Case Name: The MIAMI HERALD PUBLISHING COMPANY, A DIVISION OF KNIGHT-RIDDER, INC. and Joel Achenbach, Petitioners, v. Aristides MOREJON, Respondent
Court: Florida District Court of Appeal
Jurisdiction: Florida
Decision Date: 1988-07-26
Citations: 529 So. 2d 1204
Docket Number: No. 87-1903
Parties: The MIAMI HERALD PUBLISHING COMPANY, A DIVISION OF KNIGHT-RIDDER, INC. and Joel Achenbach, Petitioners, v. Aristides MOREJON, Respondent.
Judges: Before HUBBART, DANIEL S. PEARSON and FERGUSON, JJ.
Reporter: Southern Reporter, Second Series
Volume: 529
Pages: 1204–1208

Head Matter:
The MIAMI HERALD PUBLISHING COMPANY, A DIVISION OF KNIGHT-RIDDER, INC. and Joel Achenbach, Petitioners, v. Aristides MOREJON, Respondent.
No. 87-1903.
District Court of Appeal of Florida, Third District.
July 26, 1988.
Rehearing Denied Sept. 15, 1988.
Thomson, Zeder, Bohrer, Werth & Ra-zook and Sanford Bohrer, Miami, for petitioners.
Bennett H. Brummer, Public Defender and Bruce A. Rosenthal, Asst. Public Defender, for respondent.
Before HUBBART, DANIEL S. PEARSON and FERGUSON, JJ.
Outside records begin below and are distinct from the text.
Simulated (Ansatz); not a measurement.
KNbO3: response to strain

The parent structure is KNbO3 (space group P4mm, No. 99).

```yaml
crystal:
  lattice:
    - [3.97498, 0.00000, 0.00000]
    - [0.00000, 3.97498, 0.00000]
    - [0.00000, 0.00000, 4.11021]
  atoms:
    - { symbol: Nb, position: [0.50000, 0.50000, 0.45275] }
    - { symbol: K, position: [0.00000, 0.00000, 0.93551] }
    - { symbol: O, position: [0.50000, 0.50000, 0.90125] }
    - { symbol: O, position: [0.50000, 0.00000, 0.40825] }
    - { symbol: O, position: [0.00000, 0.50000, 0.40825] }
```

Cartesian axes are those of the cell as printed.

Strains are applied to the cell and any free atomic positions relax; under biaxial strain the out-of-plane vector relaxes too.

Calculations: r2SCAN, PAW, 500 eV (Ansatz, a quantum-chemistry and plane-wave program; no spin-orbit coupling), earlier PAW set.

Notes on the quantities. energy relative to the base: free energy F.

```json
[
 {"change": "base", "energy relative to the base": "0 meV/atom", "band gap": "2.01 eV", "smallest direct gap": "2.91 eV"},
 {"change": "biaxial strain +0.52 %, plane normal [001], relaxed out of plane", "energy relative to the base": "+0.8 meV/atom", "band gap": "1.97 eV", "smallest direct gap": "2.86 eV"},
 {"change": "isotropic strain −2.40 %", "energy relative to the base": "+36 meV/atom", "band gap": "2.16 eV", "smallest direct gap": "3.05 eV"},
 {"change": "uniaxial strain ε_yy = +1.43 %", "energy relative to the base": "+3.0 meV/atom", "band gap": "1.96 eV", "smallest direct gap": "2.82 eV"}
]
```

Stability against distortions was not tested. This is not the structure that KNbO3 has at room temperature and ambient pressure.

Judge Pearson participated in the decision, but did not hear oral argument.

Opinion:
HUBBART, Judge.
This is a petition for a writ of certiorari which seeks review of a trial court order denying a news journalist's motion to quash a defense discovery deposition subpoena served upon the journalist in a criminal proceeding below. The central question presented for review is whether a news journalist has a qualified privilege under the First Amendment to the United States Constitution, as interpreted by the Florida Supreme Court in Morgan v. State, 337 So.2d 951 (Fla.1976) and Tribune Co. v. Huffstetler, 489 So.2d 722 (Fla.1986), to refuse to divulge information learned as a result of being an eyewitness to a relevant event in a criminal case — i.e., the police arrest and search of the defendant — when the journalist witnesses such an event in connection with a newsgathering mission. We hold that the journalist has no such qualified privilege and must therefore testify concerning his or her knowledge of such an event after being duly served with a witness subpoena in the case. We, accordingly, deny the instant petition for a writ of certiorari, but certify the above-stated question as being of great public importance so as to permit further review of this case by the Florida Supreme Court under Article V, Section 3(b)(4) of the Florida Constitution.
I
The relevant facts of this ease are entirely undisputed. The respondent Aristides Morejon was charged by information with trafficking in cocaine before the Circuit Court in Dade County, Florida. He entered a plea of not guilty and filed a discovery demand for the names and addresses of all persons known to the state attorney to have information which might be relevant to the offense charged, see Fla.R.Crim.P. 3.220(a)(l)(i). The state attorney filed a response, in compliance with this demand, in which the petitioner, Joel Achenbach, a staff writer for The Miami Herald, was listed as a person who had information relevant to the offense charged. Subsequently, the respondent had a subpoena issued by the clerk of the circuit court to the petitioner Achenbach for the purpose of taking a discovery deposition concerning the petitioner's knowledge of the case, see Fla.R.Crim.P. 3.220(d). The petitioners, Achenbach and The Miami Herald, thereupon filed a motion to quash the said subpoena, and the matter came on for a hearing below.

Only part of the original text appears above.